The columns of provided data can be classified into 3 parts: wafer name, sensor values and label. The wafer name contains the batch number of the wafer, whereas the sensor values obtained from the measurement carried out on the wafer. The label column contains two unique values +1 and -1 that identifies if the wafer is good or need to be replaced. Additionally, we also require a schema file, which contains all the relevant information about the training files such as file names, length of date value in the file name, length of time value in the file name, number of columns, name of the columns, and their datatype.

Directory creation:

All the necessary folders were created to effectively separate the files so that the end-user can get easy access to them.

Data Validation:

In this step, we matched our dataset with the provided schema file to match the file names, the number of columns it should contain, their names as well as their datatype. If the files matched with the schema values then they are considered good files on which we can train or predict our model, however, if it didn't match then they are moved to the bad folder. Moreover, we also identify the columns with null values. If all the data in a column is missing then the file is also moved to the bad folder. On the contrary, if only a fraction of data in a column is missing then we initially fill it with NaN and considered it as good data.

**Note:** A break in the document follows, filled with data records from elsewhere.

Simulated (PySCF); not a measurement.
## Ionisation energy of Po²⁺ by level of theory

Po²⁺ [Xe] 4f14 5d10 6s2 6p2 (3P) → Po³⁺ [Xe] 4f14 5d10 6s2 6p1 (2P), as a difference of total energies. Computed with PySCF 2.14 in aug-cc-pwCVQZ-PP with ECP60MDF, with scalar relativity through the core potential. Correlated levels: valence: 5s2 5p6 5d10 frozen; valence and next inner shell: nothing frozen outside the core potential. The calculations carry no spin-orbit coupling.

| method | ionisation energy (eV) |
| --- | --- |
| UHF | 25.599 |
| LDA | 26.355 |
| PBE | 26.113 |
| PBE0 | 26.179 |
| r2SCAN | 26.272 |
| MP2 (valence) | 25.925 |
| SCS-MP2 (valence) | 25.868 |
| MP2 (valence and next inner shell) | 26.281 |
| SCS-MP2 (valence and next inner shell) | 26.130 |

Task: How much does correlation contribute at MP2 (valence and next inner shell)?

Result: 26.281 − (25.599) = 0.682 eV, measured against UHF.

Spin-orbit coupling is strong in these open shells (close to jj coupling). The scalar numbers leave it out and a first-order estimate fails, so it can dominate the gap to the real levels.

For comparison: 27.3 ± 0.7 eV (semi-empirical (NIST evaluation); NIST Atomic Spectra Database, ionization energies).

Data Insertion in Database:

First, open a connection to the database if it exists otherwise create a new one. A table with the name train_good_raw_dt or pred_good_raw_dt is created in the database, based on the training or prediction process, for inserting the good data files obtained from the data validation step. If the table is already present then new files are inserted in that table as we want training to be done on new as well as old training files. In the end, the data in a stored database is exported as a CSV file, to be used for the model training.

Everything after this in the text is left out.